Greece elects neo-Nazis amid new fears for euro and Europe
After Hollande's victory in France, radical Greeks give a resounding no to austerity
VOTERS in Greece have emphatically rejected austerity, throwing the country's future into uncertainty, and threatening to plunge Europe back into economic chaos.
On the weekend that France elected an anti-austerity president in Francois Hollande, the Greeks delivered an even more powerful message. The two main parties, which support the harsh budget cuts imposed by the EU, polled less than a third of the vote, a radical left-wing coalition group, Syriza, came second overall and the neo-Nazi Golden Dawn won 21 seats.
The result in Greece has led to jitters in the markets, where the euro fell sharply on Monday, and has increased the pressure on Hollande to get off on the right foot with German Chancellor with Angela Merkel, who has lost her main ally in Europe in Nicolas Sarkozy.
Commentators are agreed that it will now be almost impossible for a Greek government to support the austerity measures.
"Weeks of uncertainty are likely to follow as numerous parties vie to cobble a majority coalition, with a fresh election within two months a distinct possibility," reports The Daily Telegraph.
Mark Lowen of the BBC says: "This country is now placed into a period of intense political instability - and by extension the eurozone as a whole... The success of the new-right Golden Dawn party indicates how comprehensive a rejection of the political mainstream, the bailout and austerity there has been."
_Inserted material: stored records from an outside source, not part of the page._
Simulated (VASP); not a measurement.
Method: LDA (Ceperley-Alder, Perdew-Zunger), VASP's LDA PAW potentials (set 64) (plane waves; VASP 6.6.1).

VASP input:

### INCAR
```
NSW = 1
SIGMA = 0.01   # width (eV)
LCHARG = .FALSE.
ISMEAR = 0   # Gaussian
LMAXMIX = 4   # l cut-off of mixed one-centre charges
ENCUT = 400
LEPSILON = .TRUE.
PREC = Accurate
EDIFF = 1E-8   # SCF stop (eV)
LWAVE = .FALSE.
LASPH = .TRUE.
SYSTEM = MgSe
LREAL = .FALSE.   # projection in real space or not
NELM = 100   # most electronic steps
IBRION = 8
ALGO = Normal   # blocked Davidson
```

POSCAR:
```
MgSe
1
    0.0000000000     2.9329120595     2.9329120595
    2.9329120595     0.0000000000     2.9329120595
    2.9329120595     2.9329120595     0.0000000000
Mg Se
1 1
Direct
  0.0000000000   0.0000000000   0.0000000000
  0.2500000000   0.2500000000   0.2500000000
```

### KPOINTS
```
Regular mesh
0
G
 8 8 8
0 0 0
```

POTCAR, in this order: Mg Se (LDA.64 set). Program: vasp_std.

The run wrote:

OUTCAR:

The Times reports that the neo-Nazi group saw its support rocket from 0.23 per cent in the 2009 general election to seven per cent. The paper says its policies include putting landmines along Greece's borders to deter immigrants.
"Musclebound supporters forced journalists attending [leader Nikolaos Michaloliakos'] post-election press conference to stand as a mark of respect for their leader - prompting at least one to walk out," it adds.
The Guardian says that the results leave German Chancellor Angela Merkel isolated. "If Germany takes a tough line on Greece honouring the terms of its bailouts, it remains to be seen whether it will have Hollande's backing. Merkel could rely on Nicolas Sarkozy, but the balance of power in Europe shifted at the weekend and the political and psychological dynamics of managing the euro crisis also changed."